An Aged Man Is But A Paltry Thing, A Tattered Coat Upon A Stick, Unless…

My friend Bird Dog is waxing about poetry.

He is the rarest of things in this world to me. He rouses my mind from its torpor. I do not know what the possibilities available to me might have been, based on the space between my ringing ears, and will never know, because life is short and you have to be in a hurry.We’re all Popeye after a while and must act it. But it’s nice to have something new to chew on. New is hard for me to come by.

I can’t watch the news on television. It’s like a mildly retarded car salesman, or the woman that sprays smells on you unwonted at the department store, reading a bad newspaper to you very slowly. A printed newspaper has many uses. We covet them here. The heavy paper bags you used to get at the grocery store were superior of course, because you could cover a textbook with them as well as start fires in the fireplace, but a newspaper is pretty good. Neither of them can hold a candle to corrugated for warmth, but they recycle that stuff now. But read them? They’re like being forced to read a fourth-grader’s homework; the child of a neighbor you don’t like very much.

The Intertunnel, my beloved Intertunnel, is 99 44/100% written by people with negligible intellects telling me they can read a newspaper harder than I can. Then the apostrophe faerie comes and sprinkles their screeds with goodness everywhere.

But my Intertunnel is so large, it doesn’t matter. It’s given me the world, and everything in it. I only require the half percent that’s not twaddle. It’s too much for any man.

As I said, Bird Dog is the rarest of things, and the most valuable to me. A stranger that tells me what his life is like. He does it inferentially, mostly. A lot of words offered mean obfuscation. There was a reason Eisenhower required all major proposals to be presented to him on one foolscap page. It wasn’t because he was dumb and couldn’t read. He knew the authors would use any more than that to obfuscate, and dissemble, and cover their ass. So Bird Dog says read this, and offers a mordant word or two, and occasionally says: this is where I go, and this is what I do, and this is what I like, and this is what I think. Other than young ladies that disrobe and are ambivalent about the presence of a camera in the room, what is best in Intertunnel life besides that?

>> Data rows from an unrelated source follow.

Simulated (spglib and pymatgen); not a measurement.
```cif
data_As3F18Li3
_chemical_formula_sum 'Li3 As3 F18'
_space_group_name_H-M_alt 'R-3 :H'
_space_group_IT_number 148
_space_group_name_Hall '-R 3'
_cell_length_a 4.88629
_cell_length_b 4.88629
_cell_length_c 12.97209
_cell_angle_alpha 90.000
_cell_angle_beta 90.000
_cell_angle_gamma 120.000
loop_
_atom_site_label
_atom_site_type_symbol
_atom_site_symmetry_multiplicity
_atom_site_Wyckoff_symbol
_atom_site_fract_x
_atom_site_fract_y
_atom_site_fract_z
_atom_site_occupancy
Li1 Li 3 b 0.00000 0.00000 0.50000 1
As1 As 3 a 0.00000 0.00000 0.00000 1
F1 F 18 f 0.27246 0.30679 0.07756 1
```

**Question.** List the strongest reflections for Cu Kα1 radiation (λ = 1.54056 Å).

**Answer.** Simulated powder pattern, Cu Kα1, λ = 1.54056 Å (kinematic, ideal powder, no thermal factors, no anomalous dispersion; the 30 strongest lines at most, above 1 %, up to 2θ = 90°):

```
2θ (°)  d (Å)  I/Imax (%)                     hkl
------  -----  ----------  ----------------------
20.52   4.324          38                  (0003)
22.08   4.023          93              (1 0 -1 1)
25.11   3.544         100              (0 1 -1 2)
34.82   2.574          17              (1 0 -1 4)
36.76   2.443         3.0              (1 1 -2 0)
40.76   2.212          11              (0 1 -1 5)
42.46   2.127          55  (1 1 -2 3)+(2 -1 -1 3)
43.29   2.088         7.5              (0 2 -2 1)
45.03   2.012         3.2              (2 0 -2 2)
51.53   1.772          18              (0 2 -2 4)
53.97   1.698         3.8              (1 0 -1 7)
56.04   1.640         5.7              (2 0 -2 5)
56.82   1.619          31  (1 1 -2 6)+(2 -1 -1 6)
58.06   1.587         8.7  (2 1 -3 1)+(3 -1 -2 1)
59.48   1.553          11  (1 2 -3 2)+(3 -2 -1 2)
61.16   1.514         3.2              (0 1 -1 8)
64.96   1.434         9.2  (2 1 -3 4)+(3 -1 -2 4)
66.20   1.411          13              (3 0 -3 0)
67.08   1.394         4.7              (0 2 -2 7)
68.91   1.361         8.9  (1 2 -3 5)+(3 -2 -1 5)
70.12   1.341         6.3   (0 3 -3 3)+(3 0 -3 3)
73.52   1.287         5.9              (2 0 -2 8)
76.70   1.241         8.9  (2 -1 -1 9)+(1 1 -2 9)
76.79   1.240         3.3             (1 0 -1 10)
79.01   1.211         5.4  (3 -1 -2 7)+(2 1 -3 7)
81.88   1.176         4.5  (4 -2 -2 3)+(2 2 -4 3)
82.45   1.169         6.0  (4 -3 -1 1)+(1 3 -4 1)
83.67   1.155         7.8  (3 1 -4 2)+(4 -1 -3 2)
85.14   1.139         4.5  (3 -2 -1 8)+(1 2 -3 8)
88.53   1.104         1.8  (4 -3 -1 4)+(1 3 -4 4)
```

He reads T.S. Eliot. Did, and does. I did not, and don’t, so him telling me he does means I might.

“The Love Song of J. Alfred Prufrock” is very good, of course, but it’s a WASPy thing, and so, stranieri.

In the room the women come and go
Talking of Michelangelo.

I’m with the broads on this one.

A man is what he is, sometimes. I don’t know if I ever had it in me to be a souper, but old men just eat what’s put in front of them and don’t worry so much.

But the urge for words does comes to me from some place now; from an inaccessible but visible stone that disgorges its faeries nightly. The land of the nervously fingered beads, and Cuchulain, too.

WHAT shall I do with this absurdity –
O heart, O troubled heart – this caricature,
Decrepit age that has been tied to me
As to a dog’s tail?
Never had I more
Excited, passionate, fantastical
Imagination, nor an ear and eye
That more expected the impossible –
No, not in boyhood when with rod and fly,
Or the humbler worm, I climbed Ben Bulben’s back
And had the livelong summer day to spend.
It seems that I must bid the Muse go pack,
Choose Plato and Plotinus for a friend
Until imagination, ear and eye,
Can be content with argument and deal
In abstract things; or be derided by
A sort of battered kettle at the heel.

7 Responses

  1. Thanks, Sam. If it's true, it's my father talking.

    I read Gagdad Bob for different-the-same reasons as Bird Dog.

  2. Start here and go slowly:

    http://www.tristan.icom43.net/quartets/

    In my beginning is my end. In succession
    Houses rise and fall, crumble, are extended,
    Are removed, destroyed, restored, or in their place
    Is an open field, or a factory, or a by-pass.
    Old stone to new building, old timber to new fires,
    Old fires to ashes, and ashes to the earth
    Which is already flesh, fur and faeces,
    Bone of man and beast, cornstalk and leaf.
    Houses live and die: there is a time for building
    And a time for living and for generation
    And a time for the wind to break the loosened pane
    And to shake the wainscot where the field-mouse trots
    And to shake the tattered arras woven with a silent motto.